It's mostly exposing the functionality from the C API to Lua. In C,
lua_setmetatable() and lua_getmetatable() are required for supporting
userdata, which are not Lua tables. A good example of this is LPEG [1],
used to parse text by defining composable units of code. For a small
example:
lpeg = require "lpeg"
number = lpeg.R"09"^1 / tonumber
list = lpeg.Ct((number * lpeg.P","^-1)^1)

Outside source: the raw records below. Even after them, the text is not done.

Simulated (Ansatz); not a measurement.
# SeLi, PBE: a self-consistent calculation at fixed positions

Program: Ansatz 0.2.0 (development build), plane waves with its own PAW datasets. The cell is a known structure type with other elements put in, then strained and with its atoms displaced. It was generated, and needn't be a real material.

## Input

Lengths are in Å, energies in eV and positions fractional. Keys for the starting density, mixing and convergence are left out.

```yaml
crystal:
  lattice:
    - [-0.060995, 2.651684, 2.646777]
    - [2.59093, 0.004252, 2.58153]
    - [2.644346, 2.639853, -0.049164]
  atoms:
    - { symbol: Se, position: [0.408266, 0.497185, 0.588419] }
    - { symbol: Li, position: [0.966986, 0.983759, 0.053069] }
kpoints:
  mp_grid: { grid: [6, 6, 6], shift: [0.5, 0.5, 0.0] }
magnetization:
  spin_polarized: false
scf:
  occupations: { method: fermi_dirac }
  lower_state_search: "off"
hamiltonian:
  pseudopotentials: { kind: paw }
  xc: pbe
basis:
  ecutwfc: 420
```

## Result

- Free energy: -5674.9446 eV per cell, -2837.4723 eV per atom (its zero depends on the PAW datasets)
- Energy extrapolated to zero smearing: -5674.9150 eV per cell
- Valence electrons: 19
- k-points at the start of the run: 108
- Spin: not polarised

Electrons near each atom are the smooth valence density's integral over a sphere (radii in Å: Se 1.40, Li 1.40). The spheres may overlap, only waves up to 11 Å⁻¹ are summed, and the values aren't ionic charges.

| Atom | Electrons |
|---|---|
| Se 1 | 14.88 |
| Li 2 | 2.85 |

nums = list:match "1,20,300,4000"
print(nums[1],nums[2],nums[3],nums[4])
'list' is a userdata, which Lua knows nothing about, other than what it can
do via the metatable.
Another reason is that by just assigning the metatable to a field
__metatable required extra work by the Lua VM to check the key on each
assignment for the "special" field __metatable. This also makes it hard to
pretect the __metatable from being manipulated.
The metatable can be protected by setting, strangely enough, the __metatable
field to a value.
t = setmetatable({},{ __metatable = {} })
setmetatable(t,mt)
x = getmetatable(t)
for n,v in pairs(x) do print(n,v) end
setmetatable(t,mt)
With the __metatable field set to a table (and it can be any value other
than nil), getmetatable() will return *that* value rather than the actual
metatable, and trying to reassign a metatable will result in an error.